People put pastors on a pedestal, and rightly so. Pastors are called to be examples to their flock. They are to lead by modeling spiritual maturity and Christ-likeness. Pastors are men who are to be above reproach. Many people look to pastors as super Christians. Although they might struggle with sin or find it difficult to spend time in prayer, the pastor doesn’t, at least thats what people think. Many people envision that pastors have a special connection with God or even a direct line to him that normal Christians just do not have. All of this is just hogwash. Pastors are just like every other Christians, sinners saved by grace. Although a pastor is called to lead by example, the idea of a “super pastor” is a lie. We struggle with personal sin. We find it difficult to love our wives and families well. We sometimes struggle to find our joy in God. There are even times in which preaching on Sunday morning is the last thing we want to do. If you are a pastor reading this, you know this to be true. Yet, pastors self-inflict themselves with a demand to maintain the image of “Super Pastor”. We think we must always have the right answers even though we do not know, and we must always seem joyful even though we are in a season of melancholy, and we must always seem righteous even though we struggle with hidden sin. Not only is this the hight of hypocrisy, the pressure to carry the weight of this projected image will one day cause our collapse.

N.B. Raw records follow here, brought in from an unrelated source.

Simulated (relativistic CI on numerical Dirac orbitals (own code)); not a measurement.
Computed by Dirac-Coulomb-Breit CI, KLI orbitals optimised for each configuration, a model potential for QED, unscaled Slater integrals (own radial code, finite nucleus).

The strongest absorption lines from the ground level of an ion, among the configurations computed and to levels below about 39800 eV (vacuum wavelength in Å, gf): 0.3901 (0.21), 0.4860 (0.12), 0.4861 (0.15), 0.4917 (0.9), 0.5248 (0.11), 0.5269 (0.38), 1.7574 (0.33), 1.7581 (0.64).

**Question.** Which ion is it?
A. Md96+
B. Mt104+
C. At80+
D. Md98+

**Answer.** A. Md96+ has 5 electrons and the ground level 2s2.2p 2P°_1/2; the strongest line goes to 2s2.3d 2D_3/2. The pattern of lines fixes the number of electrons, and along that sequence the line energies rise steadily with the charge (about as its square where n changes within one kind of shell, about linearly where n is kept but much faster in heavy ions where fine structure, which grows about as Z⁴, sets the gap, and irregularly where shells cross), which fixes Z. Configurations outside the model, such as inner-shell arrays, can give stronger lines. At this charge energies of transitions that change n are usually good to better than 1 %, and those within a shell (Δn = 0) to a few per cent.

Pastor, the best thing we can do for ourselves and for our people is to shatter the illusion of “super pastor”. We must invite people into our brokenness and remind them that we too desperately need Jesus each and every day. They need to see that you too are a real person, who sometimes struggle to follow Jesus. They need to know that Jesus is the only savior, not you. Here are a few ways you can help shatter the illusion of super pastor not only for yourself, but for your church.
1. Don’t Make Yourself the Hero
Its easy to be the hero in all your own sermons and to spin illustration after illustration of your own illustrious spiritual life. Don’t do that. You are not the hero, Jesus is. In your sermons constantly be pointing to Jesus and pastors need him too. Share stories (where appropriate) of your own failures and struggle to obey the text your preaching from that Sunday. Talk about your failures as a Christ follower, a husband, or a dad. Although we want to make sure we are being appropriate and we do not want to be self-effacing to create some guise of profound humlity, we do want to be reall with our people. We want to invite them into our lives and even be vulnerable both publicly and privately. Again, caution and discernment are important here, but we must not seek to create an image of infallibility. We are not the hero, Jesus is.
2. Ask Others for Forgiveness
Pastor’s mess up a lot. We make mistakes. We speak in the flesh. We hurt other staff members in our actions. When we do sin, we must be quick to confess it and ask for forgiveness. Own up to your error and ask your brother or sister to forgive you. Every time your confess sin and ask forgiveness you begin to shatter that illusion of super pastor, and people begin to see you too as a sinner in need of grace. However humility in this way will not hinder your leadership, but help it. No one wants to follow a man who thinks he’s always right and refuses to admit he’s wrong. By displaying humility and confession not only do we shatter the illusion of our own perfection, we actually lead our people more faithfully.
3. Ask for Help
You cannot do it all. I’ve tried, trust me. Pastors must be quick to ask for help for the demands of ministry whether from another pastor, deacon, or another church member. When you ask others for help it encourages others to join together in the cause of ministry and helps raise future leaders. When we ask other people in our church for help, it shows that we are not super pastors and we need the body of Christ just like every other Christian.
4. Ask for Prayer
Ask others for prayer when needed. Again, this must be done when appropriate, but do not think so highly of yourself that you cannot ask others for prayer. We need other people to be interceding to the father on our behalf, because we need the body of Christ!
These are just four simple ways that pastors can begin to shatter the illusion that we have it all together. We don’t. Pastors need the gospel just like every human being needs the gospel. We are broken sinners whose only hope is Jesus. Pastor, make sure your people know that you are not the epitome of a Christ follower. Any maturity in your life is by the grace of God, and continually point to Jesus as the hero, and not yourself. The only super pastor who ever existed was Jesus Christ. He is the one your people need. Point them to the true super pastor.
Have you ever felt the pressure of maintaining a perfect pastor image? How are some ways we can shatter this facade?